Mission Setting 2018 and Beyond

mission

We’re well underway past the euphoria of the new year 2018.

That means you’ve made New Year’s Resolutions, goals and…are making healthy progress towards them.

Oh, wait, you’re not? Yes, you should feel bad if you haven’t made goals/resolutions or made any progress.

JUST KIDDING!!

In fact, let’s be contrarian and do the opposite of the masses with the same-old resolutions (like ‘get in shape’, ‘be more positive’, or ‘get a girlfriend’).

Building a “Mission”

Instead, why not scare yourself a little and think up of an ongoing mission? Remember Star Trek? The mission was simple:

“To go where no one has gone before”. And this was an ongoing mission for the crew of the starship Enterprise:

[youtube https://www.youtube.com/watch?v=qvX5tCo6FeM?start=42&w=560&h=315]

Goals vs Missions

While having goals or resolutions can be beneficial, more harm can come from them if you fail to reach them or suck at making them. Besides, it can be a bore to make them. If you ‘google’ goals or resolutions, you’ll undoubtedly read tonnes of blog posts about making your goals “S.M.A.R.T.”

Maybe we can take ourselves 20,000 kilometers above by creating a mission for ourselves. It’s scary, exciting and best of all, it can be your guiding light that lasts you at least a few years.

Let’s say you’re an aspiring architect. You’ve travelled afar, seen cool buildings, stared in amazement at what has been erected. You think and dream: “Why not me?”

Or you’re in this funk of quiet desperation. You have a gig, or a job…yet inside yourself you are tearing up, thinking “is this it?!”

You need a mission. Unlike the ones you see on TV or the movies (think Jack Ryan, Jack Bauer or that Tomb Raider chick), your mission is long-lasting. It’s not capture-the-flag-and-you’re done. No, it’s something that should guide you in what you DO, day-in, month-in, and year-out.

So how do you start?

Ponder on these questions:

  1. What do you want? (E.g. money? Trophy spouse? Explore the world? Free time?)
  2. Who are YOU? (E.g. What are your strengths? Where do you go wrong? What habits do you want to adopt? How would your friends/colleagues/family describe you in 30 seconds?)
  3. What activities or accolades have you DREAMED about doing or achieving? (And what does mean – is it something you really want or is it something society-at-large says you should do)
  4. What are behaviors or goals that you “should” be doing? (Note – include items that typically do NOT reflect what you really want – e.g. “I should be married by now” or “I should strive to make partner at my firm”)
  5. From the list you created in 4), which ones make you cringe? Which ones light a fire under your butt?

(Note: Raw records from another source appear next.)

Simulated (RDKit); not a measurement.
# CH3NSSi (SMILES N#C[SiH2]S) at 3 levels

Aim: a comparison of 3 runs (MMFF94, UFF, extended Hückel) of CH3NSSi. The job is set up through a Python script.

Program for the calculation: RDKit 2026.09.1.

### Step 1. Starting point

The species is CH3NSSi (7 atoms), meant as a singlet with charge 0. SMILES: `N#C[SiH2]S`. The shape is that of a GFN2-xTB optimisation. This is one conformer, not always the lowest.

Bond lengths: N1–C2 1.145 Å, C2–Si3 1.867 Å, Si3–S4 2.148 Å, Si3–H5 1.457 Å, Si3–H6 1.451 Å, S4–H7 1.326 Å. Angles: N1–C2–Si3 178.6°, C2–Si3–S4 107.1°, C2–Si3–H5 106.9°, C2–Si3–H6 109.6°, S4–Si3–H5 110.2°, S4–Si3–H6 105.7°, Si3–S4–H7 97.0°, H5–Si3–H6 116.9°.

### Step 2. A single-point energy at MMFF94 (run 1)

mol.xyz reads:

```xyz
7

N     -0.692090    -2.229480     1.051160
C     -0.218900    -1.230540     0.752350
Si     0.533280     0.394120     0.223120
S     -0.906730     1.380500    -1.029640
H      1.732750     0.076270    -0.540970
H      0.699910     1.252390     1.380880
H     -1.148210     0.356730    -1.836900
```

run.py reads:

You should aim to jot down 5 to 10 points for each of the above questions. Then, take a break. Do something else (like wash the dishes, watch TV, or whatever else). Come back to your answers later (even the next day).

Now, look for connections, recurring themes, revelations. From this, you can craft your own personal mission.

By way of example, here’s a simple ‘good vs bad’ for Socially Upward:

  • “To get 500 new readers to sociallyupward.com by April 30, 2018”.
    • COMMENT: Sure, this is a nice goal but it’s NOT a mission.
  • “To find new readers wherever I can and let them know how they too can live a socially upward lifestyle.”
    • COMMENT: This is decent and it’s a working draft of the mission statement for SociallyUpward.com

So now your turn:

Come up with your own mission. And feel free to write down your (draft) mission in the comments section below. We’re in this together!

Oh, and if you’re still hung up on New Year’s resolutions… the Asian Lunar New Year is coming up later in February!!

2 comments

  1. Sterling W. Rothschild says:

    Great description – and you’re right. It’s okay to have Goals (short term)and Missions (long term). I think some folks are stuck on what they really love, what they really want in life. That’s something to explore

    But I would distinguish between strengths and who you really are. They can be separate: Tall athletic girl that finds sports easy is her strength but she still might hate sports and love music instead.

    1. Johnny Elle says:

      Hi Sterling:
      Thx for your input.
      Yes, even if you’re good at something (like doing spreadsheets, or reading contracts), doesn’t mean that is who you are. It can, however, inform you into what it is you seek for your mission. And give you clues transferring those skills into your mission. If you’re good at finding the hidden meaning in numbers from spreadsheets, maybe that means you’re an explorer type or you have a “thing” for detective work…or turning around unprofitable businesses.